Saying that California "has forsaken racing and its needs," the president of Churchill Downs Inc. announced July 6 that the company has sold historic Hollywood Park to Bay Meadows Land Company for $260 million.
Tom Meeker, CDI's chief executive officer as well, said the company selected Bay Meadows Land from a host of other real estate development interests that also bid on the property "because it was the most attractive offer we received."
But during a press conference held at Hollywood Park, he also emphasized that as part of the deal, Bay Meadows Land has committed to continue racing at the 67-year-old Inglewood track for a minimum of three years.
"In Bay Meadows, we selected a buyer who not only recognized the value of Hollywood Park, but also is committed to continuing racing there and motivated to improve the California racing environment," Meeker said.
Hollywood Park has hosted the Breeders' Cup World Thoroughbred Championships on three occasions, including the inaugural event in 1984.
The sale of the 238-acre property, which includes a large cards-only casino, is expected to be completed Sept. 20. Although CDI will not be involved in the management of the racing facility once the sale is complete, Terry Fancher, president of Bay Meadows Land, said most of the employees would be retained. Rick Baedeker, the current track president, is to continue in that role, he said, while Jack Liebau, who runs Bay Meadows in Northern California, would be in charge of corporate operations.
Hollywood Park will remain a part of CDI's simulcast network.
A unique provision in the sale agreement would allow Churchill to re-purchase majority interest in Hollywood Park in the next three years, presuming there was a change in state policy that would allow alternative gaming at the track.
Fancher and his partners, now Stockbridge Capital Partners, LLC, have owned Bay Meadows since 1997, developing approximately half of the site while continuing the racing operation. A plan to turn the rest of the Bay Area track -- nearly 90 acres -- into a housing, retail, office, and transportation center is in the approval stage with the City of San Mateo.
But Fancher made it clear he would prefer to keep Hollywood Park alive for racing.
"We love the racing business," he said. "We love to have a place that people love to come to enjoy what the racetrack has to offer... (Hollywood Park is) a great asset as a racing entity.
"We're committed to racing at Hollywood Park for a minimum of three years," Fancher added. "But it's our goal to continue for much longer than that. For the people who are leading the state in Sacramento, this is the time to step forward to do something to help racing."
Fancher said he would continue to work with legislators to craft some sort of agreement that would lessen the impact of Indian gaming on the state's racing industry.
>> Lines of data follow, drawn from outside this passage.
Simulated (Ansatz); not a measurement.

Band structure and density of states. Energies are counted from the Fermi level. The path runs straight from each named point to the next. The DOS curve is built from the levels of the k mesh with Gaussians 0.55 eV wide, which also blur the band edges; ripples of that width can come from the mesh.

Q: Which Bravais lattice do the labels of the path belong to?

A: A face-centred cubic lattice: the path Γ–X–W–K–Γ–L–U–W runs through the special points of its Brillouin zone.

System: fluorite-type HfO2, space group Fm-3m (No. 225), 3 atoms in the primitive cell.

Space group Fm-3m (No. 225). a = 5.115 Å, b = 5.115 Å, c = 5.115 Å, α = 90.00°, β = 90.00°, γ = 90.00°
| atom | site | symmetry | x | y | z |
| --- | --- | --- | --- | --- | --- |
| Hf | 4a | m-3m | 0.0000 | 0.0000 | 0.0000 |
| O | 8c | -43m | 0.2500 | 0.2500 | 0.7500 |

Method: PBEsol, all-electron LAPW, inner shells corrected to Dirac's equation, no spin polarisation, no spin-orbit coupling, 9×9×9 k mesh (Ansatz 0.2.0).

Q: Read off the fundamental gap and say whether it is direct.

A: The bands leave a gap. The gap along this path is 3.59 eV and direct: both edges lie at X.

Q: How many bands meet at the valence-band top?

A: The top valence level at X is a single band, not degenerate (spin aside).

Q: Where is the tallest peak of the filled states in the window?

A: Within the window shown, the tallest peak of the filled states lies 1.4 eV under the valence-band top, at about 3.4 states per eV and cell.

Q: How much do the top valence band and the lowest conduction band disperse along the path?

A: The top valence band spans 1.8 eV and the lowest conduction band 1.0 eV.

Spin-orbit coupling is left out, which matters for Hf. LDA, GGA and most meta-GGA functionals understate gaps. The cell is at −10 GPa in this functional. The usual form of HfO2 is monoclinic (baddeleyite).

CDI has been disappointed with the track's financial performance since buying the facility in 1999 for $140 million from then-owner Hollywood Park Inc., which now does business as Pinnacle Entertainment Inc.
Pinnacle will continue to operate the Hollywood Park Casino under a long-term lease.
Meeker said that CDI's attempts in the past two or three years to improve the racing environment in the face of state-owned lotteries and Indian gaming -- including a failed racetrack slots initiative last year -- was a factor in the decision to sell.
"The business environment has been difficult," he said, also listing the state's energy crisis and workers' compensation issues as primary problems "that have given us pause."
Fancher said Bay Meadows Land has agreed to spend $5 million in capital improvements, provided that the California Horse Racing Board approves its license to operate and allocates racing dates. Repairing the Hollywood Park turf course, a project that had been planned by CDI next year, is the first undertaking, he said. A Polytrack racing surface for the main track is also in the works, provided that long-term racing proves viable, he said.
In the meantime, Bay Meadows Land will engage with the city of Inglewood in "cooperative discussions" about the future of the site in the event racing needs to be curtailed, Fancher said.
The pending sale of Hollywood Park follows a February announcement in which CDI officials stated they were exploring options to maximize the value of the Inglewood racetrack.
Hollywood Park is located 11 miles southwest of downtown Los Angeles and three miles from Los Angeles International Airport.